Balkinization  

Thursday, April 27, 2023

Debt Limit Charade Redux: The Humiliation of the Moderates

David Super

     As derisive as my post of yesterday was about the courage of GOP moderates, events showed that I actually gave them too much credit.  The quick and humiliating capitulation of the few Members posturing as GOP moderates confirms that there is no path to a negotiated solution to the debt limit problem and puts the ball squarely in President Biden’s court.

     After describing concessions the Republican leadership made to the corn industry and its far-right, I predicted that “[l]ikely more [tweaks] are to come.”  I did so because House GOP moderates had been circulating a (very) short list for over a week of changes they were insisting that the leadership make in the bill to secure their votes. 

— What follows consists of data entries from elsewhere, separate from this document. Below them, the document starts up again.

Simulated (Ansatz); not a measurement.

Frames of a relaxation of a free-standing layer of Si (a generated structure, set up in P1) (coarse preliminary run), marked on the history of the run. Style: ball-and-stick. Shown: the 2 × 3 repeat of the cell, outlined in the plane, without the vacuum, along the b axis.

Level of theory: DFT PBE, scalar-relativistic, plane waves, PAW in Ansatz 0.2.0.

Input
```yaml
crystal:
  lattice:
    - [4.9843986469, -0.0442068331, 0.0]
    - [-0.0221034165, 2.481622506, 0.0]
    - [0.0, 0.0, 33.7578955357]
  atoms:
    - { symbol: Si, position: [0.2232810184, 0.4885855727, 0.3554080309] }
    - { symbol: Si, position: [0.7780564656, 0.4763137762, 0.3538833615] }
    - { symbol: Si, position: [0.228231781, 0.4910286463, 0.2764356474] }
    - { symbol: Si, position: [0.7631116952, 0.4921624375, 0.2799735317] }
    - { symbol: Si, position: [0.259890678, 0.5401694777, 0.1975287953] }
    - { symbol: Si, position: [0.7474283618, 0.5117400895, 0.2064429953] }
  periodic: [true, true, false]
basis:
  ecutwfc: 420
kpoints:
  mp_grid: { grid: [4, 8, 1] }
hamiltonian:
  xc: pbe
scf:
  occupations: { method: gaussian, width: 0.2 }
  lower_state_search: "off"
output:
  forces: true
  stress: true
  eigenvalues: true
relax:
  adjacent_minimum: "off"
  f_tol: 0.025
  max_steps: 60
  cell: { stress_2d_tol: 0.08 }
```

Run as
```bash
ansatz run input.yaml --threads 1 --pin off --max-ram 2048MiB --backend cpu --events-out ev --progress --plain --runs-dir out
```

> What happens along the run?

     These changes would have eliminated neither the unseriousness of the bill nor its fundamental cruelty.  They would not have alleviated the recklessness of its repeal (with very small transition provisions for the corn industry) of the Inflation Reduction Act’s efforts to combat climate change.  And they would not have altered the provision that would gut Internal Revenue Service funding for pursuing affluent tax cheats, a move the Congressional Budget Office estimates would increase the deficit by $120 billion over ten years. 

     The moderates’ only demands were the removal of a (very) few of the most sensationally cruel sections of the bill, sections that contributed very modestly to the bill’s estimated deficit-reducing effects.  Indeed, had the leadership removed the sections to which the moderates objected and also the reduction in IRS funding, the bill’s estimated bottom line would have been essentially unchanged. 

     I did not think the moderates would get their full list, even as modest as it was, but I assumed they would get something, even something merely cosmetic.  I was wrong.  The leadership ordered them to vote for a final bill that was somewhat worse than the one to which they had objected on the issues they were raising. 

     And every single one of the so-called moderates went along.  The four negative GOP votes were all from the far-right Freedom Caucus:  Matt Gaetz, Andy Biggs, etc.  The moderates abased themselves completely.  And because they were widely known to be holding out for changes, the fact that they got absolutely none shows everyone how complete the leadership’s contempt for them is – and how wholly lacking in backbone they are. 

     When moderate Democrats have resisted legislation in the House or Senate of previous Democratic-controlled Congresses, Democratic leaders almost invariably offered them some concessions, albeit often less than the holdouts desired.  Senate Republican Leader McConnell operates similarly, as did former Republican House Speakers John Boehner and Paul Ryan. 

     This complete, public humiliation of the so-called House Republican moderates demonstrates the far-right’s utter domination of that caucus.  It also is a further humiliation of Speaker McCarthy, who presumably requested but was denied permission to offer the moderates some fig-leaf.  And the so-called moderates’ meek acceptance of their humiliation confirms that they believe the threat of primaries from the far right precludes any assertiveness whatsoever. 

     Just as some kept holding out hope in January that the moderates would band together with the Democrats to elect one of their own as speaker, some now imagine that the House Republican moderates will join with Democrats to sign a discharge petition to bring a clean debt limit fix to the House floor and avert a fiscal high-noon.  This episode demonstrates that the House leadership does not regard that as a sufficiently plausible possibility to afford those moderates even a modicum of respect. 

     Whether or not the U.S. defaults on its debt now depends entirely on whether Joe Biden is willing to adopt either a technical solution (such as authorizing the minting of a platinum coin with a high enough denomination to allow the Treasury to pay the country’s bills under 31 U.S.C. 5112(k)) or to declare the debt limit unconstitutional under Section 4 of the Fourteenth Amendment.  There will be, and can be, no negotiated settlement with this House Republican Party. 

     By the way, for those keeping score at home, we are now almost two weeks past the statutory deadline for House and Senate concurrence on this year’s Congressional Budget Resolution.  If the House GOP was, as Speaker McCarthy repeatedly insists, determined to bring our nation’s fiscal house into order, one would expect at a minimum that it would introduce, report out, and pass a budget resolution as required by law.  It will not do so, of course, because that would require it to add at least some specificity about where it would make the one-third reduction in appropriations for programs other than defense and veterans’ health care.  And that would either anger those who want a federal government that continues to function or expose the GOP’s supposed budget cuts for the unserious fraud that they are.